One of the services that CloudFlare provides to paying customers is called Polish. Polish automatically recompresses images cached by CloudFlare to ensure that they are as small as possible and can be delivered to web browsers as quickly as possible.
We've recently rolled out a new version of Polish that uses updated techniques (and was completely rewritten from a collection of programs into a single executable written in Go). As part of that rewrite we looked at the performance of the recently released mozjpeg 2.0 project for JPEG compression.

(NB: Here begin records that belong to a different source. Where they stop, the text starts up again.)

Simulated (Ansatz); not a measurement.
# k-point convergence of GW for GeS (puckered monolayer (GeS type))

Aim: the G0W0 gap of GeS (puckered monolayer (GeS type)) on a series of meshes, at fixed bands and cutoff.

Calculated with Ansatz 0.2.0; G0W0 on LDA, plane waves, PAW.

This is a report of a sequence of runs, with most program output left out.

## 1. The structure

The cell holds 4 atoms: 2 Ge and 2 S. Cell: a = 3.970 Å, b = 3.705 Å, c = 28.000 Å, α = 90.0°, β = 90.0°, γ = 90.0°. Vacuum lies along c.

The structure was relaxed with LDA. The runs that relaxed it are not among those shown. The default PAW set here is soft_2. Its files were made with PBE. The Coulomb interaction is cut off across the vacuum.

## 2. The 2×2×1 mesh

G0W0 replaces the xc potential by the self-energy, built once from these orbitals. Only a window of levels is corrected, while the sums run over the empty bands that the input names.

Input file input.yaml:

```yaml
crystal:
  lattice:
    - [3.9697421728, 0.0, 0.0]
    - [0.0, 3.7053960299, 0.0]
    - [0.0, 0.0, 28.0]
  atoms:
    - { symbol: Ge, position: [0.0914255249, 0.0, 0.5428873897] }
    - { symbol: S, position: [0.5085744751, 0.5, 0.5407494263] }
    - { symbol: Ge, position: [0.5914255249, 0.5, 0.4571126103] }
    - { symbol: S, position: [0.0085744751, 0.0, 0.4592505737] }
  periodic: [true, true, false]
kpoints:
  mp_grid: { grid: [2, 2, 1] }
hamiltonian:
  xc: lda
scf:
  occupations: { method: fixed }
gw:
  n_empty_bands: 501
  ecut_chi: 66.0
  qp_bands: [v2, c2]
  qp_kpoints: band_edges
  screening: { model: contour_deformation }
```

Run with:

To get a sense of its performance (both in terms of compression and in terms of CPU usage) when compared to libjpeg-turbo I randomly selected 10,000 JPEG images (totaling 2,564,135,285 bytes for an average image size of about 256KB) cached by CloudFlare and recompressed them using the jpegtran program provided by libjpeg-turbo 1.3.1 and mozjpeg 2.0. The exact command used in both cases was:
jpegtran -outfile out.jpg -optimise -copy none in.jpg
Of the 10,000 images in cache, mozjpeg 2.0 failed to make 691 of them any smaller compared with 3,471 for libjpeg-turbo. So mozjpeg 2.0 was significantly better at recompressing images.
On average images were compressed by 3.0% using mozjpeg 2.0 (ignoring images that weren't compressed at all) and by 2.5% using libjpeg-turbo (again ignoring images that weren't compressed at all). This seems similar to Mozilla's reported 5% improvement compared to libjpeg-turbo.
So, mozjpeg 2.0 achieved better compression on this set of files and compressed many more of them (93.1% vs. 65.3%).
As example, here's an image, not from the sample set. Its original size was 1,984,669 bytes. When compressed with libjpeg-turbo it is 1,956,200 bytes (2.4% removed); when compressed with mozjpeg 2.0 it is 1,874,491 (5.6% removed). (The mozjpeg 2.0 version is 4.2% smaller than the libjpeg-turbo version).
The distribution of compression ratios seen using mozjpeg 2.0 is shown below.
This improved compression comes at a price. The run time for the complete compression (including where compression failed to create an improvement) was 273 seconds for libjpeg-turbo and 474 seconds for mozjpeg 2.0. So mozjpeg 2.0 took about 1.7x longer, but, of course, achieved better compression on more of the files.
Because we'd like to get the highest compression possible we've assigned an engineer internally to look at optimization of mozjpeg 2.0 (specifically for the Intel processors we use) and will contribute back improvements to the project.
We're investing quite heavily in optimization projects (such as improvements to gzip (code here) and LuaJIT, and things like a very fast Aho-Corasick implementation). If you're interested in low-level optimization for Intel processors, think about joining us.
PS After this blog post was published some folks pointed out that the best comparison would be when the -progessive flag is used. I went back and checked and I had in fact done that in the 10,000 file test and so the data there is correct. However, the command shown above is not. The actual command used was:
jpegtran -outfile out.jpg -optimise -progressive -copy none in.jpg
Also, the image shown above was generated using the incorrect command because I did it outside the 10,000 file test. That paragraph above should say:
As example, here's an image, not from the sample set. Its original size was 1,984,669 bytes. When compressed with libjpeg-turbo it is 1,885,090 bytes (4% removed); when compressed with mozjpeg 2.0 it is 1,874,491 (5.6% removed). (The mozjpeg 2.0 version is 0.6% smaller than the libjpeg-turbo version).